Warriors will get in with 6-6 record
By Ferd Lewis
Advertiser Staff Writer
The Sheraton Hawai'i Bowl would be free to take a University of Hawai'i football team with a 6-6 record under a new NCAA bowl policy.
The ruling came in the wake of the NCAA approving a record 35 bowl games for the 2010 season, meaning 70 of the 120 schools that play in the Football Bowl Subdivision (formerly known as Division I-A) could appear in the postseason. Previously, teams with winning records had to be placed before bowls could entertain those with 6-6 records.
"Six and six teams are in the mix now whereas, in the past, we'd have had to take a 7-5 team first," said David Matlin, the Hawai'i Bowl executive director. Matlin attended the annual bowl meetings yesterday in Phoenix where the Hawai'i Bowl was licensed through 2014.
However, under the so-called Hawai'i Exemption which allows UH to play an extra game in most sports to help it recoup travel costs, UH has usually chosen to play the maximum allowable 13 games except for the 2007 season when then-athletic director Herman Frazier was unable to fill the additional game.

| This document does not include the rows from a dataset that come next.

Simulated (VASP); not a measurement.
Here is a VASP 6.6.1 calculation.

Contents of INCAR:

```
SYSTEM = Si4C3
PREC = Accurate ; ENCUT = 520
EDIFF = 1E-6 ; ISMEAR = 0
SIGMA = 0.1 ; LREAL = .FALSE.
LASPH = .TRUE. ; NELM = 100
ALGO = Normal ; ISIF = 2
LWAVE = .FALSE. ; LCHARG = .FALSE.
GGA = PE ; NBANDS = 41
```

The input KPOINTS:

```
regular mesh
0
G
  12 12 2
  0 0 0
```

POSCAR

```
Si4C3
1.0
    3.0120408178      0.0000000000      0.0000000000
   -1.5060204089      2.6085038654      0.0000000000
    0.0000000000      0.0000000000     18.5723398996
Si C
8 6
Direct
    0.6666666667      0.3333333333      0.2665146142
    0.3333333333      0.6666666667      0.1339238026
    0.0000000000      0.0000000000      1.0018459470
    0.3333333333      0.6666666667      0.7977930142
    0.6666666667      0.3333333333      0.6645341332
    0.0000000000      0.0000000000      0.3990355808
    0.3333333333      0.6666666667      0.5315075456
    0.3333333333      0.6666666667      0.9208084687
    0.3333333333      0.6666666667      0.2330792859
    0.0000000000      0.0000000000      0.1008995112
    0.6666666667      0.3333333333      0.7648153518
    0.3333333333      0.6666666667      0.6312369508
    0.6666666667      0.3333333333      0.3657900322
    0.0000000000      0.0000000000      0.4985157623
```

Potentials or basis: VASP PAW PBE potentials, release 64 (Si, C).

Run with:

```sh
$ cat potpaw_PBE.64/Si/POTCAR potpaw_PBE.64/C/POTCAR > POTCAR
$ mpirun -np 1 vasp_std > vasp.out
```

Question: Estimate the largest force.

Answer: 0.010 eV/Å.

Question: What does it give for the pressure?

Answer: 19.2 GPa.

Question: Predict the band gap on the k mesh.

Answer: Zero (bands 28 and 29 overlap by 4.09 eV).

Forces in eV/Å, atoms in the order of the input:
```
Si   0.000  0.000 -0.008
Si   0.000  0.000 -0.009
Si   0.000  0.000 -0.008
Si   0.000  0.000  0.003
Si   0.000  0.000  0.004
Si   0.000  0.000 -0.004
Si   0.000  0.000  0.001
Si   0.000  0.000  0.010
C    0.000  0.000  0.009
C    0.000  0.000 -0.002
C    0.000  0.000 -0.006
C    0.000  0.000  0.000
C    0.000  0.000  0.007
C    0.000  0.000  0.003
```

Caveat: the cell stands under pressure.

Last season, UH was 6-7 and was not bowl eligible for the first time in four seasons.
UH has, at times, considered playing 12 games to take advantage of the extra open date but athletic director Jim Donovan said, "we will continue to utilize (the Hawai'i Exemption) as long as it makes sense for us. Right now, in football, it allows us an extra home game and we can really use the money."
UH nets approximately $250,000 to $500,000 for each of its home games against Football Championship Subdivision teams (formerly known as Division I-AA), which would be the most likely trimmed in the event the schedule was reduced to 12 games.
The athletic department has run at a deficit six of the previous seven years and has an accumulated net deficit approaching $10 million.
The NCAA approved two new bowl games, the Jan. 1 Dallas Football Classic and the New Era Pinstripe Bowl at Yankee Stadium on Dec. 30.